What terrorist delisting of Iran’s IRGC would mean for US interests, allies in Middle East

US President Joe Biden’s administration is reportedly in the final stages of an attempt to revive the 2015 nuclear deal with Iran.

Insiders claim that Tehran is insisting that Washington agree to remove the Islamic Revolutionary Guard Corps from its Foreign Terrorist Organizations list.

The American negotiating team, led by Special Representative for Iran Rob Malley, believes that it can obtain the concessions and guarantees from the Iranian government necessary for preventing it from becoming a nuclear weapons threshold power.

Analysts think a nuclear-capable Iran would significantly empower the IRGC and likely supercharge its asymmetric-warfare campaign throughout the Middle East.

Iran has reportedly been pressing the Biden team to agree to an almost total overhaul of not only economic sanctions related to Iran’s nuclear program, but those connected to terrorist activities specifically linked to the IRGC.

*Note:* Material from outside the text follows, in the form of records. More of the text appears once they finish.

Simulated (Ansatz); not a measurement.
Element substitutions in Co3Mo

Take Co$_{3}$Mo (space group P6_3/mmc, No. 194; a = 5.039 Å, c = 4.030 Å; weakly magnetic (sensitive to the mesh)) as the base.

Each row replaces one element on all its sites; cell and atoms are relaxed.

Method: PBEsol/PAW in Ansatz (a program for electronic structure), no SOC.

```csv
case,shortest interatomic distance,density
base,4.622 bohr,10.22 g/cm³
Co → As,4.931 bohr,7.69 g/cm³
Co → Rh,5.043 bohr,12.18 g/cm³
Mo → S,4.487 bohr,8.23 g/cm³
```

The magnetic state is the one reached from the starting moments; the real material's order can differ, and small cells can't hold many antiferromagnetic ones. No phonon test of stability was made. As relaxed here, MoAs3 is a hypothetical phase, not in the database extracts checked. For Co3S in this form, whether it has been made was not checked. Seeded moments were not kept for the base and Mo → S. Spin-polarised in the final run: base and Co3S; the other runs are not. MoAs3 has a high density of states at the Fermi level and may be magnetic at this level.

Sources report that one of Tehran’s conditions to revive the Joint Comprehensive Plan of Action, the formal name of the nuclear deal, is the removal of the terrorist designation, which equates the IRGC with Daesh, and Al-Qaeda.

The Biden administration has not confirmed the leaks but has made clear it hopes to restore the JCPOA. But there are signs that it may acquiesce to Tehran’s demands.

Critics point to what they see as a serious flaw in the Biden administration’s strategic reasoning.

Michael Doran, senior fellow at the Hudson Institute, told Arab News that the deal under consideration by the Biden administration would neither prevent Iran from eventually developing nuclear weapons nor dissuade the IRGC from conducting terror attacks against American and allied interests.

He said: “Biden officials and, before them, (former US President Barack) Obama officials promised us repeatedly that the nuclear deal would not prevent the United States from working to contain the IRGC on the ground in the Middle East.

“Clearly, the nuclear deal is about much more than nuclear weapons. It will remove all meaningful restrictions on Iran’s nuclear-weapons program, thus paving the way to Iran’s early acquisition of a nuclear bomb.”